| Dirlaise |
I have a player in my game who wants her character to dabble in poisons. She's asking me lots of questions concerning how she would go about making poisons for use. I gave her the simple answer, pointing to the table in the Core Rulebook.
But what about naturally occurring poisons? If her party kills a Medium Spider, can the poison sacs be harvested for Medium Spider Poison? What about striped toadstools? Can they be found in the wild, and if she can she harvest them and avoid the cost? What if she wants to actually adventure with the goal of gathering ingredients for some of the nastier poisons?
Aside from the fact that gathering ingredients from the wild makes more sense to me than magically transforming gold into poison with a craft check, and the fact that it offers interesting adventure ideas, I'm wondering if there are rules published that might assist in allowing her to play the DIY poisoner.

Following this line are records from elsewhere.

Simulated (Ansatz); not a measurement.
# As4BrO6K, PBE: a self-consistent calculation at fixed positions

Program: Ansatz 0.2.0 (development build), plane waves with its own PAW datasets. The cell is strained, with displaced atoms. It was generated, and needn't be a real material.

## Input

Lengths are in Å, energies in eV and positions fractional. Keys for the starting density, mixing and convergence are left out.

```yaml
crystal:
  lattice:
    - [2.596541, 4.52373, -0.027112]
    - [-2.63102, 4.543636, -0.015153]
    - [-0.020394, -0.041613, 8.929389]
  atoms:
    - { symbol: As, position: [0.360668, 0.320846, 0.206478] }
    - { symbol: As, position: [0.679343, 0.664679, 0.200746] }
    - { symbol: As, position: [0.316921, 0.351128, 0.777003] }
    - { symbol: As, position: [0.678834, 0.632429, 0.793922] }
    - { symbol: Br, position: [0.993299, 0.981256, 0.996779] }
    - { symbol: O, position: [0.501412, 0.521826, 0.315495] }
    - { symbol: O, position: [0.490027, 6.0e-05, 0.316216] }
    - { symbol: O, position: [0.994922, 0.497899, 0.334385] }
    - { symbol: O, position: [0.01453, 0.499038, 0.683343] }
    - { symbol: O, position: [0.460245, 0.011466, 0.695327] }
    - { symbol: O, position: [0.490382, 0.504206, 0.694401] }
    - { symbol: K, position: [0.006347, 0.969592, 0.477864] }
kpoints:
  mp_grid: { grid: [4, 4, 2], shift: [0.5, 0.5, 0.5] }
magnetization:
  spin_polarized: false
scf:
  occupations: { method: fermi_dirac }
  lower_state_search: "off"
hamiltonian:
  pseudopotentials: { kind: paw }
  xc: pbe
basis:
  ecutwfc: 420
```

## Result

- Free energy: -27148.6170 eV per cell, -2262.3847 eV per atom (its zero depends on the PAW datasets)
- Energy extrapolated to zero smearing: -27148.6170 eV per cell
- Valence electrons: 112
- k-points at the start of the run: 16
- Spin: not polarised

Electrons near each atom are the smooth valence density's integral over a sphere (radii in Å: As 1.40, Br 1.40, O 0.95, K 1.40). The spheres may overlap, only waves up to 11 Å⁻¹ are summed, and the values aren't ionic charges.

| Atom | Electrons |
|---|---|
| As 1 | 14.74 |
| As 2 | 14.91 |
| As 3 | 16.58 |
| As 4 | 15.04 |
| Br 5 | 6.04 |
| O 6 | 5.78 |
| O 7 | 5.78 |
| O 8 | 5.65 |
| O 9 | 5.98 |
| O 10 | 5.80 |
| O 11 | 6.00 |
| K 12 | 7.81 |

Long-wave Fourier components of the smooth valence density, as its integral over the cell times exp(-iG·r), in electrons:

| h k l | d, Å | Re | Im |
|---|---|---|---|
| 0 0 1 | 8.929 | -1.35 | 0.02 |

Intuitively, I feel as though a Knowledge (nature) to identify ingredients, as well as to identify growing areas is appropriate. A Survival check to harvest makes sense, too. Any ideas if the developers have tackled this?
Lyrax
|
I haven't seen anything official, but here's what I usually do:
Knowledge (Nature) will identify ingredients (such as toadstools or venom glands), and tell the character how to harvest them. Survival can be used as a substitute.
Craft (Poison, Alchemy, Herbalism) or Heal will allow the character to distill the substance into something more usable. Again, Survival can be used as a substitute.
I don't allow the characters to substitute more than one of the two skills with Survival.
| Abraham spalding |
Part of the craft skill for poisons is stabilizing the poison so it doesn't degrade before it can be used. As such she can harvest the sacs or what not, but has to roll the skill to keep the poisons from breaking down before she can use them. This is actually a fairly (but not the rule and certainly not in pathfinder!) common problem with many organic poisons and why a craft skill roll is still needed even with "obvious" poisons.
0gre
|
| 1 person marked this as a favorite. |
I made a feat for extracting poisons from creatures.
Extract Poison
You can extract poisons from creatures you have killed.
Prerequisite: 1 rank Heal
Benefit: You can make a special Heal check to extract poison from a recently slain creature. The DC for this check is 10 + the DC of the poison, on a successful check one dose of poison is extracted plus one additional dose for every 5 points by which the your check exceeds the DC. A poison extracted in this fashion remains potent 1 hour unless a successful craft (alchemy) check is made to stabilize the poison. You must spend 1/2 the normal crafting cost to stabilize the poison and the DC to stabilize the poison is equal to the poison’s DC. Characters handling poison in this fashion have a 5% chance of being exposed to the poison unless they have the poison use class feature.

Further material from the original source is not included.